International Payment Processing: Accept Payments Globally
Learn how to accept international credit card payments with multi-currency processing. Compare cross-border fees, currency conversion rates, local payment methods, and regulatory considerations.
Expanding your business to accept international credit cards opens up a global customer base, but it also introduces complexity around currency conversion fees, cross-border charges, local payment methods, and regulatory compliance. International payment processing requires a different approach than domestic transactions, and the processor you choose can dramatically affect both your costs and your conversion rates with international customers.
This guide covers everything you need to know about multi-currency payment processing, from understanding fee structures to selecting local payment methods, managing currency risk, and navigating regulatory requirements across different markets.
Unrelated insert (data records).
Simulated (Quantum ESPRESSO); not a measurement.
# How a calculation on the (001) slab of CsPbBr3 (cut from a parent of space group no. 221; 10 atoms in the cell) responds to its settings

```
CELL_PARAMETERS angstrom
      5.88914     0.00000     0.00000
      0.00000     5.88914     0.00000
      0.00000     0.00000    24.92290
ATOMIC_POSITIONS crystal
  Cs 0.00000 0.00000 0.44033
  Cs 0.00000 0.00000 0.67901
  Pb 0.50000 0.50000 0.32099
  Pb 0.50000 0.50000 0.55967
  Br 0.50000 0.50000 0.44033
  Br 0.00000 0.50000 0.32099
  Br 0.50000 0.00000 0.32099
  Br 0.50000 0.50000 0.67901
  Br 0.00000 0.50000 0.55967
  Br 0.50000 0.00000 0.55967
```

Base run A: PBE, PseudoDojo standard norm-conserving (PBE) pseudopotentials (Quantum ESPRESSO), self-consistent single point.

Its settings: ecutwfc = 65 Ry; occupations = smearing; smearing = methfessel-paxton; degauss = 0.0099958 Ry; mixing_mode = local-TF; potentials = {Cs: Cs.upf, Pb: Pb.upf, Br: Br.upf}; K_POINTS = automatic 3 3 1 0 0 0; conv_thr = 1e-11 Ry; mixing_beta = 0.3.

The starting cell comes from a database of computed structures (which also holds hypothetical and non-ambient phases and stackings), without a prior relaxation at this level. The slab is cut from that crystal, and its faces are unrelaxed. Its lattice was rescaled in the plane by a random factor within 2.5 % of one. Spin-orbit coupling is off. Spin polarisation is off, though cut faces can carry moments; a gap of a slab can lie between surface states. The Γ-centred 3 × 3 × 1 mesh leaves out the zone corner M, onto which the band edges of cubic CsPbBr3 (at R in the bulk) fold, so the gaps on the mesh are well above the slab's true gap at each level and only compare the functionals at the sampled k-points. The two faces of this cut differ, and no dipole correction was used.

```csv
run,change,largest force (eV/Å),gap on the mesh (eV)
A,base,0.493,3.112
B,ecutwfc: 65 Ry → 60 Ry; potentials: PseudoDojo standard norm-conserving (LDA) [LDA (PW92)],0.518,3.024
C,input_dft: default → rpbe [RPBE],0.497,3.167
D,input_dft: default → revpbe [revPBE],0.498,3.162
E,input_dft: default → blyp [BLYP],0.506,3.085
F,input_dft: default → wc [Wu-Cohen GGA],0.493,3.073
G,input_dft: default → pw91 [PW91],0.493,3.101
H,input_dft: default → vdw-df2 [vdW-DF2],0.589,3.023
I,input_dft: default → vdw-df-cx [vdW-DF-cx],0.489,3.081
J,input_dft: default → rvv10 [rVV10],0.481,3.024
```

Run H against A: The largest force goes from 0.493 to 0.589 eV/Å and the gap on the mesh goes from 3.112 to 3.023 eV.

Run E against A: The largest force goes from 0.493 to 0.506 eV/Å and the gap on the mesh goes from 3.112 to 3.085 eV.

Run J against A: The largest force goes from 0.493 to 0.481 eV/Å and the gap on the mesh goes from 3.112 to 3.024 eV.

Understanding International Payment Processing Fees
When a customer in another country pays with their credit card on your US-based website, multiple fees come into play beyond the standard domestic processing rate. Understanding each fee layer is essential for calculating the true cost of accepting international credit cards.
Cross-Border Fees
Cross-border fees are charged by the payment processor when the customer's card was issued in a different country than where your business is located. These fees typically range from 0.5% to 1.5% on top of the standard processing rate.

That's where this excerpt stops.